Official photo of the meeting between Vladimir Putin and Bandar bin Sultan. We do not see the Saudi prince.
© Kremlin Press Service

After the removal of the Emir of Qatar by the United States and his abdication in favor of his son Tamim, the situation in North Africa and the Middle East has evolved rapidly. To Washington’s surprise, the Egyptian military has chosen this moment to overthrow President Mohamed Morsi, a Muslim Brother sponsored by Doha. As a result, the loss of Qatari support turned into a rout of the Brothers who also feel threatened in Tunisia, Libya and Gaza.

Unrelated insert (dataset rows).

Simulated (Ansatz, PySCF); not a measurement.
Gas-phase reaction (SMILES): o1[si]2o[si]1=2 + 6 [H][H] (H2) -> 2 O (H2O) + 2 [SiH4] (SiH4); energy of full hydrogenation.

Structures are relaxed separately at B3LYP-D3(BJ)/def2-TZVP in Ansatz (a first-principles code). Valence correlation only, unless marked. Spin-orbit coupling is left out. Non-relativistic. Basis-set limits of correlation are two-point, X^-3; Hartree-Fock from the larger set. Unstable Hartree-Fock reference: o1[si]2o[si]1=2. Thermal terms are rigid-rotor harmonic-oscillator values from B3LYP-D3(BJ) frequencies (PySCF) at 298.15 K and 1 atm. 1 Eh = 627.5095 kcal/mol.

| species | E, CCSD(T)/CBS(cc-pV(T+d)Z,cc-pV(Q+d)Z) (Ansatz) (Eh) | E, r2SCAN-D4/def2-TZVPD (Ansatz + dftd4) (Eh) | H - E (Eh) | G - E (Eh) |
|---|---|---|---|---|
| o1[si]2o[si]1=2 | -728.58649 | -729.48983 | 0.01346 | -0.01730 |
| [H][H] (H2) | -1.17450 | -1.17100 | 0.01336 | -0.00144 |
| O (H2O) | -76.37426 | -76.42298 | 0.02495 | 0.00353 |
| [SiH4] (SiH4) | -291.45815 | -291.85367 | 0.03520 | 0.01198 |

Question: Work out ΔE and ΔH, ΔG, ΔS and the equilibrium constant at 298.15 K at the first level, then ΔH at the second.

Washington has not lost heart, considering that in any case, it also controlled the Egyptian army and most other regional political forces. Although the return of the uniforms contradicts the discourse of democratization, it quickly adapted to its new partners in dialogue.

The State Department is continuing its initial plan of new regional sharing with Russia. However, the current weakness of the United States is such that it makes haste slowly. Although a just and lasting peace must evolve through joint economic development involving present forces, the U.S. plan is based on an anachronistic vision of a division into zones of influence, inspired by the Anglo-French Sykes-Picot Agreement (1916).

In this perspective, a presupposition of the State Department since Madeleine Albright is that there cannot be peace in Palestine without peace in Syria and vice versa. Indeed, any agreement with the Palestinians is immediately undermined by dissident groups through sabotage, while Baathist Syria refuses in principle a separate peace. The only solution is comprehensive, holding Syria responsible for the strength of the implementation of the agreement.

John Kerry managed to constrain Israel and the Palestinian Authority to sit at the negotiating table for nine months, that is to say, until the Syrian presidential elections. The first contacts were icy, but the State Department thinks it will have time to warm them up and get invitees to join the process for a Syrian Geneva 2. Negotiations are conducted by the Zionist diplomat Martin Indyk, who was the Middle East adviser to Madeleine Albright and Bill Clinton.

Simultaneously, Mr. Kerry has permitted Saudi Arabia to fill the void created by the disappearance of Qatar from the international scene. He allowed the Saudis six months for the solution of regional problems. In this case, Saudi Arabia is not King Abdullah, too busy testing aphrodisiacs, but Prince Bandar Ben Sultan and his brother-in-law, the eternal foreign minister for the past 38 years, Prince Saud.

However, in view of what happened to Emir Hamad of Qatar, the two men are afraid of falling into a U.S. trap, of exhausting themselves without success and in turn of being removed from the international scene, which would mark the beginning of the end of the kingdom.

Also, one must consider with the greatest attention the turnaround of their puppet, Sheikh Adnan al-Arour. In a television show, broadcast on July 31, the spiritual leader of the Free Syrian Army said he was forced (by whom?) to take up arms against Bashar al-Assad while the military way leads nowhere. He lamented that the "noble revolution" has become a "butchery" and concluded that he no longer identifies with it.

A few hours later, his boss, Prince Bandar bin Sultan, was received in Moscow, not only by his counterpart, but also by President Vladimir Putin. A terse statement was issued shortly thereafter that the discussions had focused "on a wide range of bilateral issues and the situation in the Middle East and North Africa." The press service released a photograph of the reception by the President and an old photograph of the Saudi spy chief, decidedly inaccessible since the attack which targeted him in July 2012 in response to the assassination of military leaders in Syria.

Everything is unfolding as if Riyadh was being more reasonable than Doha and was accepting the principle of the Geneva 2 Conference. Their claim would be satisfied with maintaining Bashar al-Assad in exchange for a symbolic victory in Lebanon, with the return to power of their symbol, Saad al-Hariri. This would be composed of a national unity government, including the "political wing" of Hezbollah, which would explain the recent decision of the European Union to distinguish two branches within the Party of God.